Your car alarm goes off. How do you feel?

This question is for people who have car alarms, and who have had them go off for no apparent reason. When you realize your car is making the noise, and you shut it off, what goes through your head?

Are you irritated? If so - at what? Are you embarrassed? Do you do anything differently? Do you not give it a second thought? Others?

I’ve never had a car alarm. A car in the parking lot outside my work window just went off for several minutes. I didn’t see anyone in the lot, and there has never been a history of theft/damage in the lot.

The ‘alarms’ that have come with my cars have all been just what ever stock feature that comes with them. I will rarely bump the button when unlocking the car. It bugs me, but I just turn it right off.

Thanks. I was talking about when an alarm goes off for an extended time, and the driver is nowhere around. I don’t know what sets them off - a gust of wind? A passerby bumps it?

If mine has ever gone off for an extended period, I’m not aware of it. I did set it off accidentally in my garage the other day, and it set the dogs a’barkin’.

Is there any value to car alarms? I’ve never heard anyone say “OMG! Call 9-1-1!!” when a car alarm goes off. Mostly, people seem to be either amused, irritated, or oblivious.

Do car alarms generally “time out”? This one this morning probably lasted for 3-5 minutes (tho it SEEMED longer!) I imagined someone eventually realized it was their car, and the clicked their fob to turn it off. But in my ignorance, I imagine it could well shut off after a set time.

ISTM that in the past I had heard alarms go off for quite extended periods - 10 minutes or longer.

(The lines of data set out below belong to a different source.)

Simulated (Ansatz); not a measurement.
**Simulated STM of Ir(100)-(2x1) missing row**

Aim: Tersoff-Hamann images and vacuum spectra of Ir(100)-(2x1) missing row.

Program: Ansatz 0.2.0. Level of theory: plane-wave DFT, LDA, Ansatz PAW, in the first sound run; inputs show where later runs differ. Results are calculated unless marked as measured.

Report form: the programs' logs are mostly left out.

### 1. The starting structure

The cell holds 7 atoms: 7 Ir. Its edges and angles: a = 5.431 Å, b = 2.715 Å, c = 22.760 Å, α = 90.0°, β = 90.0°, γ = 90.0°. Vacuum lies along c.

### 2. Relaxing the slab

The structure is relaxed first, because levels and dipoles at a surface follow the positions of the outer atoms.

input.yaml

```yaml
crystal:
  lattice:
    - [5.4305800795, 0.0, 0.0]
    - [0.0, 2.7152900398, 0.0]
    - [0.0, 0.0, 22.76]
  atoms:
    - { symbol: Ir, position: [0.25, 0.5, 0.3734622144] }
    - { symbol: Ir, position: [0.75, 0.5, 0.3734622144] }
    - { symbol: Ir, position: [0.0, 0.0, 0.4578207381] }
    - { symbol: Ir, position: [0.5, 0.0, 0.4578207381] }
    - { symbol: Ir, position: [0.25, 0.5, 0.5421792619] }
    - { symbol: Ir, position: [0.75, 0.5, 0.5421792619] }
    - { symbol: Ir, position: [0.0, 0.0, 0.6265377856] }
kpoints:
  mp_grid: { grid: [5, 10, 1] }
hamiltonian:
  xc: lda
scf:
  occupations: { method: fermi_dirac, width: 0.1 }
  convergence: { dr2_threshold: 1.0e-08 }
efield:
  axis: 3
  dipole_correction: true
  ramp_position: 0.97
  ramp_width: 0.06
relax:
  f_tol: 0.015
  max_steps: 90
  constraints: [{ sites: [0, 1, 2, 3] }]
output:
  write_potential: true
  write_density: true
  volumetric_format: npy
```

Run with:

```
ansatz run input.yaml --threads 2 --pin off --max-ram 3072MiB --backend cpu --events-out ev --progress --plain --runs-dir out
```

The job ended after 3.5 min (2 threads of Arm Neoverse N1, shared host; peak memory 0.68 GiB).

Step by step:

If anyone can find it, once upon a time I read a newspaper article reporting quantitative data that by itself a car alarm was useless and ignored, as one might expect, but that, e.g., a car alarm + steering-wheel lock was better than just the steering-wheel lock alone. Maybe it’s true to some extent that a casual thief would rather steal your neighbor’s car than defeat 3-4 systems at once, even if the alarm specifically is no big deal.

I was sitting in a parking lot when the alarm in the next car went off. It lasted for about 15 seconds. Two minutes later, the owner showed up. I rolled down my window and told her that her alarm had been on. It turns out, she had intentionally activated the alarm because she could not find her car. When I told her I thought her actions were inconsiderate of others, she was unconcerned.

Today’s cars have a time limit of 3? minutes.

And as someone else mentioned, no one ever thinks of calling 911 when they hear a car alarm.

I used to work at a naval air station, and the shockwave from a low-flying jet would set them off in the parking lots there. It was more funny than annoying, but air stations are noisy places, so I’d expect the reaction there to be different than, say, in a quiet suburban neighborhood.

I keep a car alarm because I’ve had a problems in the past with crackheads trying to shimmy open the lock by placing a scrrewdriver in the key hole and turning. Generally from what I’ve seen the alarm scares them off since I caught one guy in the act who ran and my front door cam caught another guy running away after it went off after he set it off.

I remember one time we were watching fireworks, and the big boomers set of a bunch of alarms. Like you said, pretty funny.

Curiously, was watching a softball game yesterday, and an alarm went off. Happened to be the car of the guy sitting next to us who we were talking with. He immediately looked over to see if it was his car, and turned it off using his fob. I didn’t ask him anything, and all he said was, “I wonder what set it off. It usually isn’t very sensitive.” I wondered if a foul ball had hit the car, but that didn’t appear to have been the case.

When i lived in NYC, a neighbor went away for a few days to attend a funeral. During that time, something set off her car alarm. Several irate people vandalized the car, which was probably disturbing several hundred residents. The doorman finally broke into her car, opened the hood, and detached the alarm from the battery.

I’m going to guess that alarm didn’t do her any good. She had fairly serious car repairs to deal with when she returned. And hundreds of people had their sleep interrupted.

Yeah, I don’t like car alarms.

If you’d have asked this two days ago I would have said, “No.” However, a local small town PD posted a video on Facebook yesterday of some footage caught by a residential home’s front porch camera. Car cruises up to where there are a few cars parked on an otherwise empty street at night. Guy gets out and tries a door on one car. No luck. Tries another car and its alarm goes off. Guy scampers back to his car and takes off.

Had it not been a quiet area at night the result might not have been the same but it worked in that case.

I usually feel like I just sat on my key fob.

I wish I could deactivate the alarm. I usually set it off by accident when the denim of my jeans rumples in just the right way to hit the alarm button when the key is in my pocket. Then I go, “how the hell do I turn this thing off?” because I can never remember which buttons I need to push to make that happen.

I would feel considerable surprise, since I junked my car five years ago.

If my car alarm went off, and I actually heard it (I live in an apartment building in New York City), I would be overjoyed. I would not call the police. I would not do anything that would interfere with the work of the car thief. I would actually go downstairs and help him, although I suppose the insurance company might have a problem with that.

I *wish *someone would steal my car. Our car, I should say, and it is a millstone around my neck. But my wife (not from NYC, but from a remote rural area) cannot imagine life without a car. So we have one. I hate it.